Transcription Tools: a survey

Field notebooks and diaries have historically been retained by natural history institutions as reference files for museum specimen and associated collecting events. More recently, however, researchers have begun to uncover vast historical data sets as part of their scholarship in scientific taxonomy, species distribution and occurrences, climate change studies, and history of science. Field notebooks contain significant information related to scientific discovery and are rich sources for data that describes biodiversity across space and time. They enhance our understanding of field expeditions by narrating meteorological events, documenting personal observations and emotional perspectives, illustrating habitats and specimen, and recording dates and locations. Unfortunately much of this information is almost totally inaccessible. Even digitized collections require users to sift through hundreds or thousands of images and take highly detailed notes to extract their content.

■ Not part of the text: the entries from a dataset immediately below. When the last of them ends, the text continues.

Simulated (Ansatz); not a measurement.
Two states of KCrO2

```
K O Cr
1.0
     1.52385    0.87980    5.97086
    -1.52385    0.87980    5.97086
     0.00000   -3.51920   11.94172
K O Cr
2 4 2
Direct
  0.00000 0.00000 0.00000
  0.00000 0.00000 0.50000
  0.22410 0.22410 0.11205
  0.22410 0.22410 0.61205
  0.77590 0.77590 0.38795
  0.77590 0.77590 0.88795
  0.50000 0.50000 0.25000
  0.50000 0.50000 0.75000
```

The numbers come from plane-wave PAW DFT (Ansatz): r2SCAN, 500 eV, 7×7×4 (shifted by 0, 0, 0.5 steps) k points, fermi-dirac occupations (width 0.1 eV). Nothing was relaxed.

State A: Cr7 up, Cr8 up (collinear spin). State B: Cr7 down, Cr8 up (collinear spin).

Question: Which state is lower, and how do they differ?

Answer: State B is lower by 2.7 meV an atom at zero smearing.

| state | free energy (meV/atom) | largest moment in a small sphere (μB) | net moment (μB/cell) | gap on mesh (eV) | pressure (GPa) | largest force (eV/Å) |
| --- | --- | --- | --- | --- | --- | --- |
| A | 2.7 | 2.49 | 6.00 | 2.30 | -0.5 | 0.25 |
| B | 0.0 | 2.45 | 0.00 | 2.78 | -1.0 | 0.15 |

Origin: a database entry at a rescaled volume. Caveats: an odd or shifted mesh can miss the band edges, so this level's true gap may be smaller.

Enter (hopefully) Citizen Scientists!  

By crowdsourcing the collection of this information and parsing it into sets of structured data, BHL users will be able to engage in qualitative analyses of scientists’ narratives as well as quantitative research across ranges of dates and geographical regions. Full text transcriptions will allow us to index and provide keyword searching to collections, and pulling facets out of this unstructured data will help make the access more meaningful and useable.The ultimate goal is for BHL to integrate taxon names, geographic locations, dates, scientists, and other types of observation and identification information with the published and manuscript items across BHL. By attaching this historical metadata to catalog records of published literature and archival collections, BHL will be able to provide a more complete picture of a given ecosystem at a given time.

To this end one of my first tasks when I arrived at MCZ was to familiarize myself with the current landscape of tools for building crowdsourcing, citizen science, and manuscript transcription projects. While there are several successful designs and models, in order to focus my scope I concentrated on those that met the following criteria:

  • Built or updated within the last three years. Granted there are some important lessons to be learned from some of the older projects, but I need some current references.
  • Use tools that are free or open source. BHL is committed to providing open access to biodiversity literature, and a good way to honor that is to focus on projects that share similar values. 
  • Have an existing volunteer base. While there is a high probability that this project will be used for outreach with BHL users, it is prudent to engage with dedicated volunteers that are already interested in and experts at transcription and citizen science.

I did not require that tools support specific markup or encoding for a few reasons:

  1. Projects generally ask volunteers to either transcribe documents or pull out structured data from them. While we might like to ask for both, there does not seem to be a sustainable model for this quite yet.
  2. Part of BHL’s current workflow for mining scientific names requires plain text (.txt) files with no markup and there is a reasonable chance that this process will be enhanced to pull out dates, locations, and other value additions.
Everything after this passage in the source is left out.